Global Corruption: Money, Power and Ethics in the Modern World

by Mark Rowe

Author: Laurence Cockcroft


Review date: 02/03/2024

No of pages:

Publisher: IB Tauris

Publisher URL:

Year of publication: 25/02/2013


Global Corruption: Money, Power and Ethics in the Modern World

A powerful, detailed, wide-ranging and unsettling book sets out just how important the fight against worldwide corruption is.

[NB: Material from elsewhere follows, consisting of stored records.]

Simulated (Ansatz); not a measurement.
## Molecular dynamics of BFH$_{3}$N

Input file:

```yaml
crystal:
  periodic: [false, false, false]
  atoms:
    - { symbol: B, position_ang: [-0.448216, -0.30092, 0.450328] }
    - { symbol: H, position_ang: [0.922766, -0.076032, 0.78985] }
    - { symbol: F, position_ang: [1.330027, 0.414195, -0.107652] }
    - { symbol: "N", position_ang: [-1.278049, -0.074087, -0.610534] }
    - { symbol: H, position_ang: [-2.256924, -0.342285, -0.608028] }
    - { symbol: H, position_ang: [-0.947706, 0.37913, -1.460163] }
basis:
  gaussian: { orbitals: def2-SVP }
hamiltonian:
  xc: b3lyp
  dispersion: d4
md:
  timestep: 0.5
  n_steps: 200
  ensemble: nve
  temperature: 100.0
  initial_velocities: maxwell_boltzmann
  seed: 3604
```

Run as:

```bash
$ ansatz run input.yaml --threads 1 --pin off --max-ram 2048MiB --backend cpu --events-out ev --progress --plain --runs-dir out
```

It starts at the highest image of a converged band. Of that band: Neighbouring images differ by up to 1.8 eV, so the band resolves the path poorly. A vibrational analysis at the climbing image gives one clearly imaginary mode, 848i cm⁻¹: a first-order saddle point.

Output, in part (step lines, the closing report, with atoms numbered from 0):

A snake which will respond with poison, and will die only with repeated attack. That is how Laurence Cockcroft, a founder of the campaign group Transparency International, describes corruption. He makes plain how widespread the problem is, for instance in China, India and Africa. But we cannot be smug; if it takes a bribe for a third-world country to give an arms contract or a licence to mine for diamonds, a country or a company (or agent) from the first-world has probably paid it. The author lists three ‘major roadblocks’ to fighting corruption, quite apart from the power of those who gain from corruption, and can call on paid politicians and politicised judges. In nearly country where corruption is endemic, there’s an ‘informal’ or ‘shadow’ economy; corruptly-gained funds can be laundered off-shore; and western governments have other concerns besides fighting corruption. Cockcroft describes how the western world backed dictators with money and turned a blind eye to corruption, if the dictators were on the side of the west in the Cold War. Since the fall of Communism, the United States and other western countries have spoken to tackling corruption, but as Cockcroft shows, the going has been tough, and the gains so far modest; because corruption is entrenched, and works with organised crime. Why bother? The author shows how corruption drives poverty and inequality and is even bad for the planet. The author throughout makes it uncomfortably obvious how corruption is personal, whether a policeman holds a car up at a roadblock until he gets a bribe, or loggers corrupt politicians for permission to cut rain-forests. He concludes: “But the snake will die only if severed at the head.”